The Columbian artist calls the sculpture Silence Dogood – a nom de plume of a young Benjamin Franklin.
Lago: The name I found on the internet – a nickname which was used by Ben Franklin when he wrote many years ago.
Lago is one of 300 artists participating in Philagrafika 2010 – and not the first to recognize how fitting it is for the largest international festival for print arts to be held in Philadelphia. Benjamin Franklin was a printer on Market Street, and it was here that Thomas Paine printed his revolutionary tract, “Common Sense.” Some of the artists draw on that legacy.
Auerbach: I have one in one of my pockets, but I don’t know where…
Lisa Ann Auerbach is an artist who prints tracts.
Auerbach: You can see they are very physical creatures.
Tracts are associated with Christian groups who proselytize through small printed handouts. When Auerbach discovered a storefront in Los Angeles filled with neatly stacked tracts, she was smitten.

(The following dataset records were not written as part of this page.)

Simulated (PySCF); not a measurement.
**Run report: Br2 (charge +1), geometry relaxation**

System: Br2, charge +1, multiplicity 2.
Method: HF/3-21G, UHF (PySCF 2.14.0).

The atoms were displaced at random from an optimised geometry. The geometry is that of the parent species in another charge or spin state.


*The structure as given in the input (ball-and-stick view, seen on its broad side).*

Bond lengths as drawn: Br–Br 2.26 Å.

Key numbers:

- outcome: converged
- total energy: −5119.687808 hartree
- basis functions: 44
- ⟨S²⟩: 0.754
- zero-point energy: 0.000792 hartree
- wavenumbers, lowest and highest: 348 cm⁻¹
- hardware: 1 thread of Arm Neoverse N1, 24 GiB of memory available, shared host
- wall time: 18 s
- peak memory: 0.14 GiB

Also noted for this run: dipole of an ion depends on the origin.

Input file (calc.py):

Auerbach: The graphics were really amazing – but the message was all exactly the same – it was all about accepting Jesus or go to Hell. I thought we could do a lot with this medium. Instead of all the same messages, we could have all different messages.
Auerbach got writers and designers to produce tracts on topics ranging from Darwinian theory, to bicycle safety, to environmental advice. Hundreds are available for free at the American Philosophical Society Museum. Auerbach asked her writers to turn up the attitude.
Auerbach: I wrote one about toilet seat covers – it’s called an Insidious Scourge – which is in the style of threatening religious tracts. It’s about how toilet seat covers are bad for the environment and you should just squat.
Curators of Philagrafika say to most people, the printing process is as simple as a keystroke. The purpose of the festival is to stretch the idea of printing as a creative tool.
Take Pepon Osorio – he’s a Philadelphia installation artist who recently found an x-ray image of his mother’s skull. He enlarged the image to 8 feet by 10 feet and had it printed on 100 pounds of confetti.
Osorio: It took me only, like, 7 months to convince a printer to do it. Everyone who I went to said forget it, you’re crazy, I’m not doing this. Think of confetti – how after a carnival the streets are covered with white confetti. Printing right on to of it. That’s what I did.
Osorio says it allows him to both celebrate his mother’s life, and prepare for her eventual death. That piece is on the floor of the gallery at the Pennsylvania Academy of Fine Art, one of 88 local institutions collaborating on the festival. Many of the curators are staff members of the city’s major cultural institutions.
Artistic director Jose Roca says he could only pull off such a large collaborative show in Philadelphia.
Roca: To make almost 100 institutions collaborate to one common goal – that would never happen in New York, for example. That’s something I’ve experienced only here.
Philagrafika 2010 continues until April 11.